• Mel Butcher

Two Leaky Pipelines for Women in STEM?

Updated: Jan 16, 2021

large pipe leaking water at joint

Like many of you, I'm familiar with what the Society of Women Engineers refers to the "leaky pipeline" - the fact that even after we get a cohort of women to earn engineering degrees, they exit the profession at a higher rate than their male-counterparts. The Society helped lead a study to gain insights into why these women were leaving. There wasn't one answer, but it is noteworthy that a large percentage sited "workplace climate." Clearly, we still have work to do even after getting women into the field. (See also: The Society of Women Engineers National Survey About Engineering; How can we STEM the tide of women graduates leaving science? by WEF; Stemming the Tide research conducted by a team at UW Milwaukee)

Recently, I learned that the term "leaky pipeline" is also used to refer to the girls who never even make it into a STEM field to begin with. While it can be easy to get disheartened looking at information like this, I believe we must acknowledge that there are multiple places where there's work to do, and then focus on an area near you where you can make a difference, no matter the size.

What do we know about *this leaky pipeline? Well, according to research by Microsoft, "While the U.S. Bureau of Labor Statistics predicts that technology professionals will experience the highest growth in job numbers between now and 2030, only a fraction of girls and women are likely to pursue degrees that enable them to fulfill these news jobs."

Reasons identified from the study included peer pressure, lack of role models, lack of support from parents or teachers, and misconceptions about what STEM careers look like in real life. Thankfully, this work also uncovered some recommendations to better support young women in STEM studies and, ultimately, careers. No surprises here, the concepts recommended include: creating hands on experiences, providing role-models, ensuring there is encouragement of interesting and cultivating the bravery to try things students may not yet have confidence in.

What can I do?

You can do a lot! Here are a few resources to start you off...

For Young Students

I'm not a parent and, let's face it, there is an ever growing library of STEM resources for young students. Here are a few to get you started:

Women in STEM and their allies:

Are you a man working in a STEM field? Congratulations, there's a lot you can do to help your female colleagues! From small things, such as sharing salary information with women colleagues to help ensure they get equitable pay for their work and standing up for women who share ideas in meetings... all the way to big stuff, like sponsoring a woman colleague that shows potential *even if she does so in a way that's not like you, and taking parental leave to normalize both the breaks themselves and successful return from family breaks.
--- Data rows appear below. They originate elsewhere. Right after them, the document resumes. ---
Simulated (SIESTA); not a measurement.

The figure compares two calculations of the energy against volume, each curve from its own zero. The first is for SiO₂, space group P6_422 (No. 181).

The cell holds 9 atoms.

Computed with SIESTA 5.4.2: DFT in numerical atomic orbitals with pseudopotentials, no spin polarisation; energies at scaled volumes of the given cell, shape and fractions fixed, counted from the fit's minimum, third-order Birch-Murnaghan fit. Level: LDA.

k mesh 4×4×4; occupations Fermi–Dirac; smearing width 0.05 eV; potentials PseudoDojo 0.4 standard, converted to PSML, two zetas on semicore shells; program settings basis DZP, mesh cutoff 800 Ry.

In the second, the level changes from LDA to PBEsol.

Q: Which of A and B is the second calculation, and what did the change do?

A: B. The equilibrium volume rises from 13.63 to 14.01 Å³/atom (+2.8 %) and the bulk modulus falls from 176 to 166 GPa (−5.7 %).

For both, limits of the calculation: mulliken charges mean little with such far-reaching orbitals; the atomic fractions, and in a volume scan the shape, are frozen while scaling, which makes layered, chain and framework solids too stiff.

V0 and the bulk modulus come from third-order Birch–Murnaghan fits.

*Note that research shows that men are more effective sponsors than women, regardless of the gender of the person being sponsored. This means you (men) cannot leave all of the work of advancing women to the few women executives who have made it. We need you to chip in.

Women in STEM, I know you are strong and intelligent. We all need support in different ways at different points in our life. Here are a few of the resources I have found most helpful:

  • A Career That Soars! [Disclosure- I am a partner of this organization]: This is a personal leadership and career development resource for career-motivated women led by Susan Colantuono and Michelle Redfern. If you're an emerging or experienced woman leader working inside an organization *and you have ambition to advance... ACtS! is for you. This is a distraction-free (i.e. non-social-media) place to converse, network, and learn from other successful, ambitious women. I'm a regular contributor in this space and would *love to see you there.

  • Self Care: We see this topic a lot these days, which is great. What's important is that you give yourself the care that's right for *you. A couple resources for you: (1) Erika Jefferson, founding leader of Black Women in Science and Engineering (BWiSE), hosts discussions on this topic for Black Women every Sunday. Follow her on LinkedIn or check out BWiSE here. (2) Rebekah Mechtenseimer of Empowering Women in Industry spoke on this several times recently (2020); check her out here.




We have our work cut out for us. Step by step we go. Don't feel alone. Find a network of support that works for you; ACtS! does it for me, but there are many resources that are just a few clicks away...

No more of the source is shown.